I am working on an optimal control problem,more specifically on minimum-time control under input constraint $|u(t)| \leq 1$, and I need to figure out the commutation curve of a bang-bang control (so $u(t)=\pm 1$). I know that for the double integrator :
$\dot{x}_1=x_2$
$\dot{x}_2=u$
the commutation curve is simply given by $x_1(t)=\pm x_2(t)^2+c$ so it's a family of parabolas. In my problem I have :
$\dot{x}_1=x_2$
$\dot{x}_2=-\omega^2 x_1-2\gamma x_2 + u$
where $\gamma,\omega >0$.
The solution of this system (with suitable initial conditions i.e. $x(0)=(0 \ 0)^T$ ) is :
$x_1(t)= -e^{-\gamma t}-\gamma te^{-\gamma t} \pm 1$
$x_2(t)=\gamma^2 te^{-\gamma t}$
The $\pm 1$ depends on what input I want to start with and w.l.o.g. I can start with $u=1$.

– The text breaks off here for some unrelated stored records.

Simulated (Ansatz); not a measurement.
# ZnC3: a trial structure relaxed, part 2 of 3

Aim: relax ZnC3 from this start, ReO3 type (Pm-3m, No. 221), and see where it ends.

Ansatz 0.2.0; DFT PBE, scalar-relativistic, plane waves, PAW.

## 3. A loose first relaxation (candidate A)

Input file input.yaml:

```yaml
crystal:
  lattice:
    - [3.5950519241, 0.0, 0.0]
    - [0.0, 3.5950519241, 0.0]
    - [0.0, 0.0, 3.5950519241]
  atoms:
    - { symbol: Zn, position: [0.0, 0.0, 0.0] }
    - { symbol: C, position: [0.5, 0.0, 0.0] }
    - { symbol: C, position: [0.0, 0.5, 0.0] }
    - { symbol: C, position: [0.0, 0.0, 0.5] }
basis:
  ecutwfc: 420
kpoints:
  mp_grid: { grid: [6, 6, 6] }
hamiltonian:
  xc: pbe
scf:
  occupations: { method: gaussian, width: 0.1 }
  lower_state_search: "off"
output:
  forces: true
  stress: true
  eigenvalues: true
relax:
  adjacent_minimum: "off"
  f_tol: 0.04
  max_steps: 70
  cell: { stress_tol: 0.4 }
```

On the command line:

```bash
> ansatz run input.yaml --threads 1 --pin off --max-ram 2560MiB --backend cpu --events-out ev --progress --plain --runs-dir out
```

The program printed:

Then, how can I write the commutation curve for these trajectories? I thought about writing :
$x_1(t)=-e^{-\gamma t}-\frac{x_2(t)}{\gamma} \pm 1$
but I don't even know if this is an actual geometric curve. This last formula comes from the fact that $x_2(t)$ is already contained in $x_1(t)$ but the constant multiple $\lambda$.